Hubway Capstone-- Preliminary Exploration of Data¶
Hubway is a bike-share program collectively owned by the metro Boston cities; Boston, Cambridge, Somerville, and Brookline. It is operated by Motivate, who manages similar initiatives in NYC, Portland, Chicago, Washington DC, and several other metro areas in Ohio, Tennessee, and New Jersey. They are opening up operations in San Francisco during the month of June, 2017. Hubway currently exists as a system of 188 stations with 1,800 bikes.- For this project, I investigated shared data for the months of January, May, June, July, and October during the years of 2015 and 2016.
- Of concern were the questions of;
- How do riders use the bike-share service?

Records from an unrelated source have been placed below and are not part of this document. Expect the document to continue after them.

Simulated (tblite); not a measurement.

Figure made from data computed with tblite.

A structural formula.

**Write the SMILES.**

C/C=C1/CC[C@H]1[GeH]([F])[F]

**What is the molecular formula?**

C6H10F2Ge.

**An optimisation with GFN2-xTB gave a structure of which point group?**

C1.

- Are the bikes used as a conveyance or for recreation?
- What type of customer uses the service?
- How do riders use the bike-share service?
Once the database has been created and verified, first observations are made abut the data's structure and characteristics, such as outliers and null values. Also, at this time there's consideration into what hypotheses can be or can't be proven.¶
Import libraries
In [2]:
import numpy as np
import scipy.stats as stats
import seaborn as sns
import matplotlib.pyplot as plt
import pandas as pd
#import sqlite3
from scipy import stats
Load SQL database
In [3]:
import sqlite3
hubway_db = './database/hubway_full.db'
conn = sqlite3.connect(hubway_db)
c = conn.cursor()
In [6]:
#hubway_db.describe()
pd.options.display.max_rows = 1000
Looking at outliers in tripduration that were detected in various dataes
October 12, 2016
In [13]:
oct_12 = pd.read_sql('SELECT * FROM hubway_db WHERE "stoptime" LIKE "2016-10-12%"', con=conn)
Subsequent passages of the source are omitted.